Njideka Akunyili Crosby: Predecessors

Opener 30

Exhibition Website

Oct 14 2017 - Dec 30 2017

Njideka Akunyili Crosby's large-scale paintings have garnered international attention for their investigations into the confluences, contact zones, and third spaces of culture in her work. The paintings represent a fusion of her Nigerian upbringing, her immigration to America, and her subsequent marriage to a white Texan. Her artwork also plays with and subverts preconceived notions of Western art history by including portraits of her African family, material references to her Igbo tribe’s customs, and images of Nigeria’s British colonial past. Her subject matter focuses on quotidian aspects of domestic life, taking place in conventional, albeit subtly Nigerian, interiors.

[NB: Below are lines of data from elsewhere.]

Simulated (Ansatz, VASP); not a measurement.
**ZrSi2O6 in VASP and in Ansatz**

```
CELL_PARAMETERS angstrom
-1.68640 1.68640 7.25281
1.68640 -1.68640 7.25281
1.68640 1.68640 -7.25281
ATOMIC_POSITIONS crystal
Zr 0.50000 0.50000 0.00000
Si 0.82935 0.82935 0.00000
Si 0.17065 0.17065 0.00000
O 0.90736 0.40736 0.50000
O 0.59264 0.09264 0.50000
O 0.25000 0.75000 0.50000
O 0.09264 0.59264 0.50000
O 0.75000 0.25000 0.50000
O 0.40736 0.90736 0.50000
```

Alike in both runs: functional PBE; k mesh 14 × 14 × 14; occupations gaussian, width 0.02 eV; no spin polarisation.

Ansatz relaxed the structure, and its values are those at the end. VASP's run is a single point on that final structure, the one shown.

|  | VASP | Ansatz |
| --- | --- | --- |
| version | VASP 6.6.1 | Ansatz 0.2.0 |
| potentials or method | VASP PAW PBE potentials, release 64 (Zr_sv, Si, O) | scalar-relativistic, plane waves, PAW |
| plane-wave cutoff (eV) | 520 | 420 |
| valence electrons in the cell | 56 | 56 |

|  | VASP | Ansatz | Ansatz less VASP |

Njideka Akunyili Crosby: Predecessors unites for the first time many works from the artist's Predecessors series. The series celebrates her family and Nigerian background through portraits of her late mother, an important political figure in Nigeria, her sister, and the artist herself, as well as re-imaginings of her grandmother’s kitchen table with all of its pots and pans alongside the traditional Nigerian assortment of "tea things" (the artist’s own phrase).

While distinctly personal, Akunyili Crosby’s themes are universal. For example, Mama, Mummy and Mamma (2014) features the tea things of her grandmother (Mama), as her sister sits at the table (Mamma), and a picture of her mother as a young girl hanging on the back wall (Mummy). Although specifics may elude an audience outside of the Akunyili family, the painting has an intrinsic accessibility, allowing the viewer to insert his or her own familial memories and emotions into the domestic scenes, and to consider the role that traditions play in everyday life.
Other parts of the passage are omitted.